Veteran Spotlight: U.S. Navy Veteran Levern Paul Lessard

JACKSON, La. – It’s been said that a family that serves together, stays together, and the Lessard Family certainly did their part to keep our country safe and their family unit intact.

Lever Paul Lessard was born to Olabar and Leia Lessard on Feb. 3, 1923 in Gonzalez, La. He was one of 10 children who helped run the small Lessard farm. “In those days, everyone that lived on the farm worked on the farm from the time they were ten years old.”

Farm life was not easy, he admits, but you got used to the routines. “Certain things you had to do on a daily basis – for example, me and my brother has to do all of the milking,” he says. “We milked the cows and fed the chickens while our older brothers worked the fields.”

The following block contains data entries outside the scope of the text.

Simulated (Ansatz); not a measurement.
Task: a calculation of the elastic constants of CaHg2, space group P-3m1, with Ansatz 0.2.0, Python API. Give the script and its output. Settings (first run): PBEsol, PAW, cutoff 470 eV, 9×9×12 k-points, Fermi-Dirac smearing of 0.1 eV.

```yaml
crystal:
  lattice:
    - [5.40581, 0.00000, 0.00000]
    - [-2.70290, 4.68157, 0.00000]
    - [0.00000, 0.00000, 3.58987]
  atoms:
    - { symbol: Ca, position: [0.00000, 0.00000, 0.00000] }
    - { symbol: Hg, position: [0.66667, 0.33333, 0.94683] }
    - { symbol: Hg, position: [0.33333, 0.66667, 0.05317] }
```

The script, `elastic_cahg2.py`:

All of the Lessard boys, six out of the 10 children, joined the U.S. Armed Forces during WWII. The two oldest were drafted, the other four volunteered.

“I was at the draft age, but I volunteered to serve,” says Lessard. He was a trained welder at the time, but was sent to the Seabees by the U.S. Navy. “They were crying for cooks, so I volunteered to cook!”

Lessard was sent to Virginia where a new type of boot camp training was starting. At the time, there was a huge need for a new type of warrior called the “Seabee,” and in November 1942, the training center moved to Camp Peary outside Williamsburg, where more than 100,000 Seabees were born.

According to Lara Godbille, head of the U.S. Navy Seabee Museum in Port Hueneme, Calif., which was the largest West Coast construction training center during the war, “The Seabees went from zero to 325,000 — and that’s because nobody else had the skill sets they had.”

For advanced training, he was sent to Davisville, a village in the town of North Kingstown in Rhode Island that was formerly the home of the Davisville Naval Construction Battalion Center, which housed the U. S. Navy’s SeaBees.

After his Seabee training, Lessard was shipped to New Guinea and was assigned to the 150th Naval Construction Battalion that helped build supplemental barracks for transit personnel.

“I followed specific recipes to help feed a lot of Seabees,” says Lessard who had to use 35 lbs of meat per meal, in some cases. “You were supposed to follow those recipes because they were all proven meal builders designed to feed 100 people at a time.”

Lessard says that his fellow shipmates voted steaks as their favorite meal and those dreaded cold cuts as their least favorite meal. Regardless, his day would start at 4 a.m. and end at 9 p.m. every single day.

“After the war was over, I got out of the service,” says Lessard who was honorably discharged. For his service and dedication to our country, he earned a Good Conduct Medal, National Defense Medal, Asiatic Pacific Ribbon with one star, and an American Theater Philippine Liberation Ribbon with one star.

Shortly afterwards, Lessard says, “I met a local girl named Hilda Lavigne and I married her.” The couple had one daughter together prior to him being recalled into the Navy and being shipped out to the Philippines.

“At the time, it was against the law for any woman to divorce a service man without his consent, but Hilda did it anyway,” says Lessard who learned of his divorce while deployed.

Despite the heartache, Lessard traveled the world, worked hard in the Navy, and eventually remarries. “I married Vera Smith from Algiers, La., on March 2, 1960,” he says with a smile. “We never had any children together, but we loved each other for 43 years.”

The couple made military life work for them. He mostly operated out of the Norfolks, Va., area and she worked for the local retailer, Sears, Roebuck and Company.

“My unit resupplied the fleet out in the Mediterranean Sea for about six weeks at a time,” says Lessard.

He spent 21 years’ total serving his country, and he and his wife moved back home to Louisiana after his retirement. They purchased 30 acres in Denham Springs, Louisiana, and built their home there. He took a job at a parts company that supplied big factories with gauges.

Lessard says that given the opportunity, he would rejoin the Navy again. “It was a good life, theoretically speaking,” he says. “I was away from home a lot, but I traveled almost every sea in the world.”

He’s been living at the Louisiana Department of Veterans Affairs Louisiana Veterans Home in Jackson, La., for about two months now. “I didn’t have any place to live by myself so I figured this was the best place to live,” he says. “I like it here!”

Lessard has even been able to reconnect with a guy he says grew up about one mile from him. “My (childhood) friend turned 75 a few days ago,” he says with a sly smile. “I pick at him and say: You little kids need to grow up already!”

“Nobody believes that I’m 96,” says Lessard. “I just eat right and don’t drink or anything like that. I guess that’s part of good living.”